The distance form S to E is measured on the substrate 20 along the direction from the edge of the sputtering table 10 toward the center of the same.

Refer to FIG. 6 a diagram showing the distribution of Hf concentribution from S to E (measured along the direction from the edge of the sputtering table to the center of the sputtering table). From FIG. 6, it is observed: Hf concentration decreases continuously from the edge to the center, i.e. there is an Hf concentration gradient on the substrate 20. The as-deposited sample having a typical composition Fe_48.5CO_20.7Hf_10.9N_19.9 is tested with a VSM (Vibration Sample Magnetometer) and a high-frequency permeameter. Test results are respectively shown in FIG. 7 and FIG. 8. From FIG. 7, it is observed: The as-deposited substrate 20 has an obvious uniaxial anisotropy, i.e. there is a very great anisotropic field (over 150 Oe) along the radial direction, and saturation magnetization is easily attained in the direction vertical to the radius direction. FIG. 8 is a diagram showing the magnetic spectrum of the as-deposited sample with a typical composition Fe_48.5Co_20.7Hf_10.9N_19.9. From FIG. 8, it is observed: The sample can reach a resonance frequency over 3 GHz, and the relative permeability thereof is over 100 at near 3 GHz. Test results indicate that the material of the (Fe_xCo_y)_zHf_uN_v system fabricated according to the present invention has superior magnetic properties and high-frequency magnetic performance.

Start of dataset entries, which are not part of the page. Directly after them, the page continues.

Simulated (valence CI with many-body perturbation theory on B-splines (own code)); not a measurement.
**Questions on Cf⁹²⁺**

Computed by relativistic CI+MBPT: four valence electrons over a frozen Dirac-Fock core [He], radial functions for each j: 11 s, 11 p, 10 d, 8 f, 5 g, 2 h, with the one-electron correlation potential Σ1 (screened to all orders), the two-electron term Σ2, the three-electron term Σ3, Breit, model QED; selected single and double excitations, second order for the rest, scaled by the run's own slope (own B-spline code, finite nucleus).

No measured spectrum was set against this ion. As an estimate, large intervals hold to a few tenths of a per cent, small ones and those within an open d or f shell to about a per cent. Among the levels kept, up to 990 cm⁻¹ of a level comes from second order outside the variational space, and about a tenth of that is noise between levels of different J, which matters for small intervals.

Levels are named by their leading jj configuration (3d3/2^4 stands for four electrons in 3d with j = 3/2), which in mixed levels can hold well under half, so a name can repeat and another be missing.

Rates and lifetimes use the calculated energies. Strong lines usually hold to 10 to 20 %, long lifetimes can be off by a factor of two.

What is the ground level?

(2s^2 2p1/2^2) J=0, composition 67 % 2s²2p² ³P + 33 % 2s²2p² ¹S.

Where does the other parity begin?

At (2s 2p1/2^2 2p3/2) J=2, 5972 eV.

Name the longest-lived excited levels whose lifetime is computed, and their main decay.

From the experimental results of two material systems mentioned above, it is known that the concentration-gradient high-frequency ferromagnetic film fabricated with the method of the present invention has a saturation magnetization (Ms) of between 12 and 25 kG, a uniaxial anisotropic field of between 50 and 400 Oe or more and a self-resonance frequency of near 3 GHz or more according to the concentration of the doping.

Those described above are only the preferred embodiments to exemplify the present invention but not to limit the scope of the present invention. Any equivalent modification or variation according to the spirit of the present invention is to be also included within the scope of the present invention.

Claims

1. A method for fabricating a concentration-gradient high-frequency ferromagnetic film, which is realized with a vacuum sputtering method, comprising:

arranging a primary material target exactly below a sputter-coated substrate to achieve the on-substrate concentration uniformity of the components coming from said primary material target; and arranging at least one doping target at a position deviating from the center of said substrate to create a doping concentration gradient on said substrate along a direction.

2. The method for fabricating a concentration-gradient high-frequency ferromagnetic film according to claim 1, wherein the components of said primary material target are selected from ferromagnetic materials.

3. The method for fabricating a concentration-gradient high-frequency ferromagnetic film according to claim 2, wherein said ferromagnetic material is selected from the group consisting of iron, cobalt and nickel.

4. The method for fabricating a concentration-gradient high-frequency ferromagnetic film according to claim 2, wherein said ferromagnetic material is a ferromagnetic alloy.

5. The method for fabricating a concentration-gradient high-frequency ferromagnetic film according to claim 4, wherein said ferromagnetic alloy is an alloy of magnetic transition metals or an alloy of transition metals and rare earth elements.

6. The method for fabricating a concentration-gradient high-frequency ferromagnetic film according to claim 2, wherein said ferromagnetic material is a non-metal magnetic material.

7. The method for fabricating a concentration-gradient high-frequency ferromagnetic film according to claim 6, wherein said non-metal magnetic material is a magnetic oxide material.

8. The method for fabricating a concentration-gradient high-frequency ferromagnetic film according to claim 1, wherein the components of said doping target are selected from the group consisting of metals, oxides, nitrides and borides.